Thu | Apr 25, 2024

Court blocks judge’s bid to dismiss conflict-of-interest claim

Published:Tuesday | February 7, 2023 | 1:48 AMTanesha Mundle/Staff Reporter
Attorney-at-law Hugh Wildman.
Attorney-at-law Hugh Wildman.

A last-minute effort by the lawyer representing Chief Parish Judge Chester Crooks to dismiss a “conflict-of-interest” matter being pursued by former Education Minister Ruel Reid and Professor Fritz Pinnock against the judge, via judicial review, failed on Monday after the Supreme Court rejected the strike-out application.

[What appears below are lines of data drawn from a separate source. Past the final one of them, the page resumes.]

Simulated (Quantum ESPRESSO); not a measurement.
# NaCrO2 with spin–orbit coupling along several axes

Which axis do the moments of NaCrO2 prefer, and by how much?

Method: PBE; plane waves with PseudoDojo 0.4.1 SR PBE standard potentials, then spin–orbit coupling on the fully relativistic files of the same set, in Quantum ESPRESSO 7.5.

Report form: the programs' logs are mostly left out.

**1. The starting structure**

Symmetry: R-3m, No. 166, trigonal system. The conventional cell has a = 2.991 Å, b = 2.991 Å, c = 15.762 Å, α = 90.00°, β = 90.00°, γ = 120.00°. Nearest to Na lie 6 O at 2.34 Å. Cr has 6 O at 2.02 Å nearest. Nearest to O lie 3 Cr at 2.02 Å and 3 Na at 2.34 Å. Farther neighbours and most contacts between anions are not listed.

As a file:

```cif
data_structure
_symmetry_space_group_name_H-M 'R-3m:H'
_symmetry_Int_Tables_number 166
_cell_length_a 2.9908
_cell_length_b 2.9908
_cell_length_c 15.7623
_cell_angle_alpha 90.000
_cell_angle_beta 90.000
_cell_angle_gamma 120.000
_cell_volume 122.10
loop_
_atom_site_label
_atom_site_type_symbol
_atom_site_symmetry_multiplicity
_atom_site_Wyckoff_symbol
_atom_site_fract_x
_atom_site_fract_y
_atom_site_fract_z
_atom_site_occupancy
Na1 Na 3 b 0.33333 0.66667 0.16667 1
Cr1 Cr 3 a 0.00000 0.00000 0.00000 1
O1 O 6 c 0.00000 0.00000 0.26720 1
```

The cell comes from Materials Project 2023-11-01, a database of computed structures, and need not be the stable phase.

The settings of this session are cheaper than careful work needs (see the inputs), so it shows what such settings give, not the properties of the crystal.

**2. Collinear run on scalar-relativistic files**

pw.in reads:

The two claimants were granted permission to challenge Crooks’ decision that they had a case to answer in the multimillion-dollar fraud case before the Kingston and St Andrew Parish Court.

Reid and Pinnock, the former Caribbean Maritime University (CMU) president, are contending that Crooks should not have ruled in the matter as he had admitted to a conflict of interest. They want the court to quash his ruling.

Crooks, after handing down the ruling in February 2021 and ordering that the matter proceed to trial, had recused himself, stating that there is a possible conflict of interest as one of the accused was known to him personally.

It was later revealed that the supposed conflict of interest was in relation to his attendance at Munro College while Reid was head boy.

However, at the start of the judicial hearing, attorney-at-law Lisa White, of the Attorney’s General Department, urged Justice Cresencia Brown Beckford to strike out the claimants’ case during a preliminary point in law.

She argued that the defendant was acting in the remit of his jurisdiction and that in the absence of any allegation that he acted improperly or without jurisdiction, the appropriate recourse would have been to appeal his ruling.

Given the nature of the application, White said, the option would have been open to the claimants to renew their application before a different judge in the Parish Court.

She also submitted that there was no formal order from the judge for the court to consider and that the defendants, in their affidavit, did not state what the conflict of interest was or how it has prejudiced their case.

White, in urging the judge to dismiss the case, argued that the matter was an academic exercise.

“These proceedings serve no useful purpose but to delay the criminal matter in circumstances where the claimants have an alternative recourse,” she added.

Her arguments were endorsed by Financial Investigations Division’s (FID) lawyer Shawn Steadman. The division is an interested party in the claim.

Attorney-at-law Hugh Wildman, who is representing both claimants, countered her argument by insisting that the alternative remedy cannot be considered after leave has been granted. He questioned why the defendant did not appeal the decision when leave was granted.

“Nothing she said has any merit. It is not for the claimant to say what was in the judge’s mind when he said he had a conflict of interest,” Wildman said.

Following their submissions, Justice Brown Beckford ruled against the application while indicating that she would give her reasons later in writing.

Meanwhile, Wildman, in his substantive submissions maintained that the judge made an error when he embarked on the ruling with knowledge that he had a conflict of interest

According to him, the judge may have intended to have an honest and fair hearing but his expression evidenced an “apparent bias”.

“It is not the fact that they know each other, but the fact that he had a problem that is the issue. If he had said nothing, nobody could have taken issue with it, but the fact that he said something means it was operating on his mind,” the lawyer argued.

Wildman will continue his submission today.

Reid, his wife Sharen, their daughter Sharelle, along with Pinnock, and Brown’s Town division Councillor Kim Brown Lawrence, were arrested by law-enforcement agencies in 2019 in connection with a major fraud and corruption probe by the FID involving transactions at the CMU.

The charges include conspiracy to defraud, misconduct in a public office at common law, and breaches of the Proceeds of Crime Act.